Sometimes it's hard to leave town. I just rediscovered Brasserie V's muffaletta sandwich, which is a perfect stack of Genoa salami, tasso ham, mortadella, fontina, tomato and roasted red pepper layered on ciabatta. And the new Trapani Pizza, 1441 Regent St., which does a reliable thin-crust pizza, cut into neat squares, delivers. Which means we never really have to leave home again.
But there is that sense of obligation to take a country drive, when summer starts, and the only drive I know well enough to manage is the one to New Glarus. Plus, it's a fail-proof pastoral.
You pass the little village of Paoli along the way, which is reason enough to leave Madison, especially now that the town is home to the Cottage Goddess Gift Shop (despite the twee name a wonderful fall-out of retro ceramics, bargain-priced wing chairs reupholstered in toile and brightly painted rehabbed dressers). And then there is New Glarus' yodeling dreamscape of chalets and Swiss gift shops.
And mostly there is the assurance of good food. If you overshoot New Glarus, the Dining Room in Monticello is still probably the best country restaurant in southern Wisconsin. And if you don't overshoot Little Switzerland, you get your choice of the Glarner Stube, which dishes up first-rate, authentic Swiss cuisine, and the New Glarus Hotel, which tries.
So why did we end up at the New Glarus Hotel? I like the sense of history. The hotel, one of the first buildings in New Glarus, was constructed before the Civil War, and the dining room was once a theater hosting traveling vaudeville revues.
I like the view from the balcony tables - the only place to dine here (the dark interior feels grim and claustrophobic), because they allow you a perfect view down First Street, so you can see the appetite-whetting New Glarus Bakery and Ruef's Meat Market. And I like the determined attempt at Swiss Miss attitude: the lace curtains, the warm waitresses dressed in dirndls, the soundtrack of faux folk music ("wonder and joy in our chalet").

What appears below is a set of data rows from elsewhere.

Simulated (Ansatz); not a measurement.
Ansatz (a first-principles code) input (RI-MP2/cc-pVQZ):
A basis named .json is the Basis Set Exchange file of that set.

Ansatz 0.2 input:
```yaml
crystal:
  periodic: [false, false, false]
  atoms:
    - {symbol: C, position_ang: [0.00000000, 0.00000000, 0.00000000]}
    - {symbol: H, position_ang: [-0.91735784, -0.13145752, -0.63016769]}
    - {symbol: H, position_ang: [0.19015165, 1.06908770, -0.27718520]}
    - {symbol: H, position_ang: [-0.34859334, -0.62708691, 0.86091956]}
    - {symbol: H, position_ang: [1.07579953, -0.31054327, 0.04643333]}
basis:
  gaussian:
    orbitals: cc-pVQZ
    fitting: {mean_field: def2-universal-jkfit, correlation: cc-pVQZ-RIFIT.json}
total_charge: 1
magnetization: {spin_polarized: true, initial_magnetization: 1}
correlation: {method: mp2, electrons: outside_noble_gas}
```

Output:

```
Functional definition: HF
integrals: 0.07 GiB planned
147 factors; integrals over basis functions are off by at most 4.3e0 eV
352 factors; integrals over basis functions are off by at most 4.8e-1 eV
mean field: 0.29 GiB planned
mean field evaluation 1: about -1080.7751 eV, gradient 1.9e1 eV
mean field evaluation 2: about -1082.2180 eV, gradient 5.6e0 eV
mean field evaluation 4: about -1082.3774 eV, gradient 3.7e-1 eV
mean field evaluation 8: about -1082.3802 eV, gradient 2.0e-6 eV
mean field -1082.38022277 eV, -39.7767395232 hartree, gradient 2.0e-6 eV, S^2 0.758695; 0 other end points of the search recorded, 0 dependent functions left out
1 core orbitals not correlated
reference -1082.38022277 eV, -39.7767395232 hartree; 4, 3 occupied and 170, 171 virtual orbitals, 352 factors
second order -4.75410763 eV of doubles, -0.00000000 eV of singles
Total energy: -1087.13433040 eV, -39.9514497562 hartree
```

Though frankly, as it turns out, I could do without the folk music, which sometimes turns a little dirge-like.
So does the food, but you get plenty of it, and some of it is fine. Dinner starts with a big, standard-issue salad buffet (an unfortunate touch: the frozen peas rattling around in a bowl), but you don't want to fill up if you're ordering the Swiss signature dishes, which are the only reason to come here. Though, depending on what you order, you might actually want to fill up. I've had very satisfying meals here before, so I'm guessing we came on an off night.
That would explain the geschnetzeltes dish - a plate of browned veal, sliced thin and served in a light cream sauce. All of which sounds good, and usually is, but this time the meat was tough and someone had poured too much salt in the sauce, enough to leave a throaty after-burn. Also surprisingly disappointing was the usually rousing sauerbraten. The strangely uniform slices of marinated beef were also a bit tough, but more puzzling was the oddly restrained and soupy sauerbraten sauce, which was thin, relatively tasteless, and lacking the requisite sweet and sour snap.
The disappointments, though, were redeemed by a good wienerschnitzel, the three big pieces of pounded veal wrapped up in an addictive golden egg batter. And the battered walleye pike was a sweet serving of meaty fish. Add the light spaetzli and the crusty, browned roesti potatoes and it's hard to complain, especially when you get a slice of German chocolate cake to go (quite good once it had time to soften up).
Next time I come to New Glarus, I'll wait for the hotel's Sunday morning buffet brunch, which lets you choose from a snaking smorgasbord of all the house specialties along with the kind of dessert table (think every variety of home-baked bar) that is emphatically worth leaving home, and that pizza, for.